On November 24, 2006, the Company entered into two interest rate swap agreements with a notional amount of $150.0 million and
$350.0 million. These agreements expire in two and three years, respectively. Both agreements allow the Company to convert a
portion of its variable rate interest to a fixed rate at 4.9975% plus (2.00% to 2.50%) and 4.94% plus (2.25% to 2.50%), respectively.

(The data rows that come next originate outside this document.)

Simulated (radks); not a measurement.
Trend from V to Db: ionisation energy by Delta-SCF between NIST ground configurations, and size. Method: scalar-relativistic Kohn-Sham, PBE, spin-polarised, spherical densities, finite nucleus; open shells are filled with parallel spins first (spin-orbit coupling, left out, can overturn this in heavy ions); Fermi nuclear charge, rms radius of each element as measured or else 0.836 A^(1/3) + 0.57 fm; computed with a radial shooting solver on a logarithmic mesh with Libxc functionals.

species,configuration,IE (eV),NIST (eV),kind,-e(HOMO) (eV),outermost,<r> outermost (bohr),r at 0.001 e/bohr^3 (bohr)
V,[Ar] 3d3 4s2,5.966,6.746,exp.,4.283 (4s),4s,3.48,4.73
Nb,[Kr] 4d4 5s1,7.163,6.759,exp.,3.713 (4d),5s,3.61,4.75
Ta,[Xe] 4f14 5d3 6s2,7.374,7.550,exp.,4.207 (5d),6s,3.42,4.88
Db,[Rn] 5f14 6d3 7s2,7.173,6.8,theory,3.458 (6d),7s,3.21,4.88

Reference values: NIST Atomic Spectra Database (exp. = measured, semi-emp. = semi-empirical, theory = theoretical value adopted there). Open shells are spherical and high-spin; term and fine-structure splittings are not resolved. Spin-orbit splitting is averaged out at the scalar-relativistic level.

On December 19, 2006, the Company announced that (1) BSG, other than its Armstrong-McCall division, will not retain its rights to
distribute the professional products of L’ Oreal through its distributor sales consultants (effective January 30, 2007, with exclusivity
ending December 31, 2006) or in its stores on an exclusive basis (effective January 1, 2007) in those geographic areas within the
U.S. in which BSG currently has distribution rights, and (2) BSG’ s Armstrong McCall division will not retain the rights to distribute
Redken professional products through distributor sales consultants or its stores. In replacement of these rights, BSG entered into long-
term agreements with L’ Oreal under which, as of January 1, 2007, BSG will have non-exclusive rights to distribute the same L’ Oreal
professional products in its stores that it previously had exclusive rights to in its stores and through its sales consultants. Armstrong
McCall will retain its exclusive rights to distribute Matrix professional products in its territories, and BSG will retain exclusive rights
to distribute Matrix products in its stores and by its distributor sales consultants in its BSG Canada territory. We expect the impact of
the loss of BSG’ s exclusive rights to distribute L’ Oreal professional products in BSG stores and by its distributor sales consultants to
negatively impact our consolidated revenue by approximately $110 million during the last nine months of our 2007 fiscal year. This
number includes anticipated ancillary impact on revenue from other products that may be indirectly affected by these developments.